Research by John R. Lott Jr. highlights just how geographically concentrated the murder problem is in the United States. Of the more than 3,000 counties in the country, 52 percent had zero murders in 2020, while the 31 counties with the highest murder rates (the worst 1 percent) had 42 percent of the nation’s murders. Expand the focus to the worst 2 percent (62 counties), and these accounted for more than half (56 percent) of U.S. murders in 2020. Lott concluded: “Murder isn’t a nationwide problem. It’s a problem in a small set of urban areas …”

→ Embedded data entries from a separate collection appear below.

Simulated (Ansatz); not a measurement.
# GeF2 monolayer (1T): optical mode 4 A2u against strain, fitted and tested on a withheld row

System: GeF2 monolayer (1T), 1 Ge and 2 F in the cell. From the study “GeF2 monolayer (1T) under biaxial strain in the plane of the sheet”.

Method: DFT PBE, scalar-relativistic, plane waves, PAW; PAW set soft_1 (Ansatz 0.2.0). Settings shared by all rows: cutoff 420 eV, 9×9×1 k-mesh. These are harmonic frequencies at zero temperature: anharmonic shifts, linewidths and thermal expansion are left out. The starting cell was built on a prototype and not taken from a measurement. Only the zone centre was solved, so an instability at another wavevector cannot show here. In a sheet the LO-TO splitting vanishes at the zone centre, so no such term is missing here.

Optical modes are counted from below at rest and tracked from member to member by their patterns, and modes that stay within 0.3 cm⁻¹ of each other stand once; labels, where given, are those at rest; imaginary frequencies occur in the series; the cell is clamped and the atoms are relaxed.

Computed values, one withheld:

Yes, but what about “gun violence”? What about the inflammatory rhetoric of Democrats demonizing the National Rifle Association (NRA) as somehow to blame for America’s crime problem? Among other things, Lott took into account rates of firearm ownership, and found an inverse relationship between the prevalence of murder and rates of gun ownership: “According to a 2021 Pew Research Center survey, the household gun ownership rate in rural areas was 79% higher than in urban areas. Suburban households are 37.9% more likely to own guns than urban households. Despite lower gun ownership, urban areas experience much higher murder rates.”
So much for the correlation between gun ownership and crime. What do we know about the correlation between politics and crime? The five U.S. cities with the highest per capita murder rates are St. Louis (69.4 per 100,000 population), Baltimore (51.1), New Orleans (40.6), Detroit (39.7), and Cleveland (33.7). In the 2020 presidential election, Joe Biden got 82 percent of the vote in St. Louis, 87 percent in Baltimore, 83 percent in New Orleans, 94 percent in Detroit and 80 percent in Cleveland. In other words, the most dangerous cities in America are all Democratic Party strongholds.
These facts are not difficult to discover, if anyone is willing to do a few Google searches, but you would probably have no idea about any of this if your source for news was ABC, NBC, CBS, CNN, PBS, the New York Times, the Washington Post or the Associated Press. The so-called “mainstream media” seem to operate as a cartel, doing everything in their power to prevent the public from learning the truth about crime in America. Consider the simple matter of what counts as a crime story of national interest. The cartel media love to go into 24/7 coverage mode on “mass shootings,” but are notably selective in their choices as to which ones deserve such attention.
For example, did you hear about the mass shooting in Philadelphia last week? One person was killed and four others were wounded in an incident in which more than 50 shots were fired in a garage in the city’s Kensington neighborhood. According to WPVI-TV, this was the 84th mass shooting in Philadelphia since 2020, but how many of those mass shootings got so much as one word of coverage on CNN? Pretty close to zero, I’m sure.
The fact that Philadelphia has had more than 500 homicides in each of the past two years? CNN and other members of the media cartel ignore it, for the simple reason that the bloody carnage which has earned the city the nickname “Killadelphia” doesn’t help advance the preferred political narrative.
Most of the facts about crime in America don’t fit that narrative. According to the FBI, in 2021 there were about 23,000 homicides in the country and, based on data from 2019, about 54 percent of U.S. murder victims are black people, most of whom are killed by other black people. It is impossible to discuss violent crime in America without acknowledging that at least half of it involves black people, both as victims and perpetrators, despite the fact that blacks are only 14 percent of the U.S. population.
The national media clearly doesn’t want to discuss this — for reasons that are fundamentally political — and so the picture of crime in America conveyed by the media is distorted beyond recognition. This political distortion produces a yawning chasm between the reality of crime and its portrayal in the news media.
— Robert Stacy McCain in Why Do Democrats Think They Can ‘Win’ the Crime Issue?